This guide sets out below the key issues and aspects of procedure when dealing with misconduct at work.
Misconduct generally relates to two types of behaviour: minor misconduct such as unauthorised absence or poor time keeping and gross misconduct such as theft or physical assaults.
Disciplinary procedures should ideally set out examples of what classes of behaviour you consider to be gross misconduct. Give careful thought to whether there are acts of misconduct that, when carried out at your specific workplace or within your industry will amount to gross misconduct.
Appoint an investigation officer to investigate the alleged misconduct and recommend whether it is reasonable to instigate a formal disciplinary process. They should take notes of their findings which will be made available to the employee and the disciplinary officer.
Ideally the investigation officer will not be involved with the situation and will be separate from the disciplinary officer, although this is not always possible particularly in smaller companies.
It may be reasonable to ask an external person (e.g. independent HR adviser) to perform the role of investigation officer, disciplinary officer or appeal officer, depending on the nature of the allegations and/or the individuals concerned internally.
You may wish to hold an investigatory hearing with the employee themselves to gather necessary facts. They have no legal entitlement to be given advance notice or to bring a companion (trade union representative or fellow worker) to that meeting but this is good practice.
The courts have made very clear that suspending an employee during the investigation process should not be a ‘knee jerk’ or default decision. Suspending an employee without considering whether it is reasonable could be a breach of the implied duty of trust and confidence owed to the employee, and it could also undermine the fairness of your process.
Before deciding whether to suspend an employee, consider the following factors:
Could the suspension potentially damage the individual’s reputation to such an extent that they cannot rectify it even if you decide no misconduct has occurred?
Could the matter, if it ends in their dismissal, end their career?
Is the alleged misconduct serious enough to justify suspension and would the employee’s continued presence at the workplace causes a risk to staff, property, or clients?
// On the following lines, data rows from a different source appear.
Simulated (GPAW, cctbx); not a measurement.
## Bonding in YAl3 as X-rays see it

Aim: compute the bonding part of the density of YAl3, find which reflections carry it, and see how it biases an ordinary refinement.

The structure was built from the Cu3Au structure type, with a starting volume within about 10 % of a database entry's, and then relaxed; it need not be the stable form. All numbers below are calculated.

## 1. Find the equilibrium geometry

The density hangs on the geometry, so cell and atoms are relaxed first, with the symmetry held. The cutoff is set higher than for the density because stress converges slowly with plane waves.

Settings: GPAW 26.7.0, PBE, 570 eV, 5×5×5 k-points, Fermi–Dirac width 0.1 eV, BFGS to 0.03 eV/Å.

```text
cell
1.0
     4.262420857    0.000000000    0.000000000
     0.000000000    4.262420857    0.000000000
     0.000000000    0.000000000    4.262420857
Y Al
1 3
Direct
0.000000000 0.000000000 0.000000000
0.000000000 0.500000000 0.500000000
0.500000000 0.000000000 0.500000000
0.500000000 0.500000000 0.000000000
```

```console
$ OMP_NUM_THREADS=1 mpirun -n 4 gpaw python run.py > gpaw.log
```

Would the individual’s presence, perhaps, unintentionally hinder the investigation, for example by making witnesses feel uneasy about speaking up?
Are there alternatives, e.g. temporary move to another team?
If you suspend the individual, this should normally be paid, as brief as possible and kept under review. See useful ACAS advice.
If the matter is escalated to a disciplinary meeting, decide who will hear the disciplinary meeting. Ideally this would be someone independent of the alleged misconduct and investigation (see above re use of external parties). It may be appropriate for the investigating manager to present their findings in a report and attend the disciplinary hearing.
Formal invitation: invite the employee to the formal disciplinary meeting in writing and giving them reasonable notice (preferably at least 48 hours). Your invitation letter should set out:
the meeting arrangements - it should be held as soon as possible to ensure a prompt resolution of the concerns
full details of the allegations and copies of relevant documentation which will be relied on at the meeting (including, for example, the investigation report)
the possible consequences and whether dismissal is a possibility
the employee’s right to submit relevant information and/or call relevant witnesses at the disciplinary hearing, and
the employee’s right to be accompanied by a trade union representative or a workplace colleague. There may be situations where it might be reasonable to permit the individual to bring someone else e.g. family member but it will be for you to decide whether this is reasonable in the circumstances.
Postponing the meeting:
The employee can ask you to postpone the meeting so their companion can attend. You are legally obliged to postpone it by up to 5 days only.
If their companion cannot attend the postponed meeting, you should exercise your discretion either to proceed with the meeting or to agree a longer postponement. Check your policy in case it puts any specific obligations on you to agree longer postponements.
If the employee is persistently unable or unwilling to attend a disciplinary meeting without good cause, it may be reasonable to proceed with the meeting in their absence. This should only happen if you have warned the employee this is your intention, have given them at least one or more chances to attend before proceeding in their absence, and have encouraged the employee to attend the meeting by other means e.g. attending by telephone or submitting written representations.
At the disciplinary meeting, the manager should:
read the concerns out and ensure that the employee understands them
give the employee an opportunity to explain matters and say anything they wish, and
explore possible mitigation such as apologies, family circumstances, etc.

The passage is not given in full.